The stream flows again... but with raw sewage | Jerusalem Post
Driving south along the Dead Sea on Route 90, from Jericho to Ein Gedi, one sees awe-inspiring, thundering waterfalls flowing from the desert plateau to the right, out of a canyon a road sign identifies as Nahal Kidron. The stream then runs strongly toward the salt sea.
But a few hundred meters from the road, the flow's stench becomes overwhelming. Its water is brown, and its banks littered with refuse.
The Gihon Spring's waters used to flow down the Kidron Valley, until they were diverted to provide water to local communities. Nahal Kidron is flowing again, but this time... with raw sewage.
And Jerusalem is once again central to a key environmental issue with serious political ramifications.
The beautiful wadi (desert stream) runs from east Jerusalem, where it cuts past the walls of the Old City (and the appropriately named "Dung Gate") and the Mount of Olives, becomes a deep canyon as it whirls eastward through the Judean Desert plateau, passes several Arab localities, and finally gushes into the Dead Sea.
But the stream is no longer beautiful, as every single drop of its 28,000 cubic meters (280 million liters) per day is comprised of sewage from Israeli and Palestinian urban areas. The spectacular waterfalls and the rock faces at its end are blackened by the brownish, scum-filled flow.
And a few dozen kilometers to the south, tourists bathe in a Dead Sea revered for its skin-enhancing properties.
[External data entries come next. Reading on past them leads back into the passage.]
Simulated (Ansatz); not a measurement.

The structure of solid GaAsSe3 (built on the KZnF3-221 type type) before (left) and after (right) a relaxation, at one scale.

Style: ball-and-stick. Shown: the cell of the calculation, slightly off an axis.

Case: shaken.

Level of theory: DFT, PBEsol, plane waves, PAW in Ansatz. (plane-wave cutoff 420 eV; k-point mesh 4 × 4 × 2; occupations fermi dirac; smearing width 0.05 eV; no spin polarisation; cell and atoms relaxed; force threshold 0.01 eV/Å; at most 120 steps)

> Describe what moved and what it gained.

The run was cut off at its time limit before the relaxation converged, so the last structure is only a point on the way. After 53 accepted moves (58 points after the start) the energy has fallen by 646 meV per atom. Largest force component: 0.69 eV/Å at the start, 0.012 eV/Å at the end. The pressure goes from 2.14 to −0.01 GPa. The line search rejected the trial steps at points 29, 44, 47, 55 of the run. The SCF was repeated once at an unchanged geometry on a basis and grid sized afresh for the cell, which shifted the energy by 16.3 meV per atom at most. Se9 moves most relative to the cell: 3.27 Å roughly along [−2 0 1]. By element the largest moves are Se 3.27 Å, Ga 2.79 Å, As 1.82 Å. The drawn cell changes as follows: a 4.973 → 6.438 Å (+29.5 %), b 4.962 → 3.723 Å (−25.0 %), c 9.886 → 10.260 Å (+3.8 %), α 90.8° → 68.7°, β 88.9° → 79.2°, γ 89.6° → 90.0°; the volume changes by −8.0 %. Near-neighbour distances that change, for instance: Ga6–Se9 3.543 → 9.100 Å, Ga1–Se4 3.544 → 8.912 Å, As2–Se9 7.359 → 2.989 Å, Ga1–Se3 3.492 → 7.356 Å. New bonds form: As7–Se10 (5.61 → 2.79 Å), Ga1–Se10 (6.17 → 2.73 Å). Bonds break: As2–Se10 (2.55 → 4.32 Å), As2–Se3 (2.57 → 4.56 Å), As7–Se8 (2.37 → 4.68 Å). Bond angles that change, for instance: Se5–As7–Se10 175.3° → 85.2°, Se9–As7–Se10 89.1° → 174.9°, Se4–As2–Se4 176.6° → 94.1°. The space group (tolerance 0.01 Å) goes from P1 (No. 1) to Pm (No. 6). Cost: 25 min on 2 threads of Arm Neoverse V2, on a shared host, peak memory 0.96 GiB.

Eighty-five percent of that sewage comes from east Jerusalem, according to the Jerusalem Wastewater and Purification Enterprises, a subsidiary of the Gihon Company (Jerusalem's water company), including Arab and Jewish neighborhoods on the far side of the Green Line, such as East Talpiot and Har Homa.
The remaining 15% originates from Bethlehem and Beit Sahur, both cities administered by the Palestinian Authority.
And since Israel has annexed east Jerusalem, it is responsible for treating wastewater from this area. A joint Israeli-Palestinian solution has been sought for years, but now Israel is looking for unilateral solutions.